August 15, 2002

Core Values and Core-Value

by Dr. Mike Armour

Ethics are suddenly in the national spotlight. Daily headlines scream the tale of corporate scandal and professional misconduct, even among high church officials.

In response, businesses big and small are reassessing their behavior. They are revising policies in light of core values. So, too, are churches and non-profits.

Going forward, organizations must zero in on core values. Customers, stockholders, and constituencies will demand it. Over the months ahead, expect countless PR campaigns centered on organizational values.

Identifying "Core-Value"

In addition to core values businesses, professionals, and non-profits should also focus on what we might call "core-value." You provide "core-value" when your product or service helps your "customer" attain what he or she values highly.

Core values and core-value are two different things. Core values center on what you value. Core-value centers on what your customer values. (And we use the word "customer" here to include your clients if you are a professional, or your constituency if you lead a non-profit.)

Core values drive your business. Or at least they should. "Core-value" generates the customer loyalty and enthusiasm on which you depend.

To identify core values, you gaze inwardly. You look deep within yourself. But to identify core-value, you must get outside yourself. You must step inside your customer's view of the world to see what he or she finds valuable.

What's Your Core-Value?

When asked why customers come to them, businesses and non-profits commonly identify their core-value as one of the following:

  1. It's our product.
  2. It's our pricing.
  3. It's our quality.
  4. It's our selection.
  5. It's our service.

Actually, your core-value is none of these. They merely represent the features of your business. You're excited about these features, and rightly so. Which makes it easy to assume that customers and clients share your excitement.

In truth, they don't. Their excitement (if any) has little to do with your products and services. Rather, it hinges on what they can accomplish with your products and service. Absent that benefit, they will have little enthusiasm for what you offer.

What Does the Customer Value?

Just like you, customers have a hierarchy of values. Within that hierarchy are core values (or primary values) surrounded by a supporting array of secondary values. Customers buy your services or products to further one or more of their values, either primary or secondary.

So, ask yourself, "When customers or clients come to me, what specific value(s) are they hoping to advance? Do I know for sure?" Until you can answer that question, you've not identified the core-value you provide.

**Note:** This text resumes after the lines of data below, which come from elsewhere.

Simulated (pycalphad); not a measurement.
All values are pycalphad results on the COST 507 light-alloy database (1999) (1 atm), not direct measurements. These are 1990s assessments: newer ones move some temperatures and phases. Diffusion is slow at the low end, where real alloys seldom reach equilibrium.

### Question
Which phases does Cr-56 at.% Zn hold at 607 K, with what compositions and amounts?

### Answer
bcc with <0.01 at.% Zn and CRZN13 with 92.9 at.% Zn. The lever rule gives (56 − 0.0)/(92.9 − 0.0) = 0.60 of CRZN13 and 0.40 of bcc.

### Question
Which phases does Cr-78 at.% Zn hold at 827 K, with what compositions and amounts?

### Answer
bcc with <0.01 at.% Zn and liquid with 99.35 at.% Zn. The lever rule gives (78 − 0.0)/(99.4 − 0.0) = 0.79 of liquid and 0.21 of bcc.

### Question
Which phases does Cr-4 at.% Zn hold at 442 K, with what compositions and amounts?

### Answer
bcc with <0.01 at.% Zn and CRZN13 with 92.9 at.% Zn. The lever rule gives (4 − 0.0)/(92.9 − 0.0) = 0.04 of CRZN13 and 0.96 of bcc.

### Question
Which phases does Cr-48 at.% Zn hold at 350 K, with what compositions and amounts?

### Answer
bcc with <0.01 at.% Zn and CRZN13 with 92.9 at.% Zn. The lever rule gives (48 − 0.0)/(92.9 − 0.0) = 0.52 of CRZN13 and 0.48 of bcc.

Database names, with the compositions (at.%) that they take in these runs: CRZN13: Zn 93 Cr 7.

Tie Products to Core-Value

Remember, customers and clients are not paying for your product or service. They are paying to further a value that is dear to them.

Whenever possible, tie your products and services to your customer's core values. A product identified with core values is worth more to your customer than one that only serves secondary values. The more you help customers and clients succeed in the realm of their core values, the greater the core-value you provide.

Core-Value and Non-Profits

Like their profit-making cousins, non-profits must also focus on core-value. For them, however, the task is a bit more daunting, for they have two entirely different sets of customers. One group consists of "clients," people who make use of the non-profit's services. The other group are the "donors."

Non-profits do not typically think of contributors as customers. But they should. Like customers in the traditional sense, donors are "spending" money to advance something they cherish or value. Non-profits succeed by creating a core-value that resonates with their donors' core values.

Non-profits are sometimes naive about donor motivation. They simply assume that contributors give to the same ideals and goals that motivate the people who head the non-profit. But as the old saying goes, that "ain't necessarily so." Donors contribute for a host of reasons, all of them tied to personal value systems.

As non-profits diversify their range of services, they attract donors with a correspondingly diverse set of motivations for giving. It becomes more challenging to know what motivates the support of specific contributors. More than once I've seen non-profit leadership discontinue a program or service, considering it of only secondary import, only to learn that it was the primary reason that many of their donors supported them.

Here then is the "golden rule" (the rule that brings in the gold): Before you ask for support, know the core-value you provide for your donors. If you can't name that core-value right now, take time to find out what it is — and soon. Donors always give to what they think is important, not what you happen to value.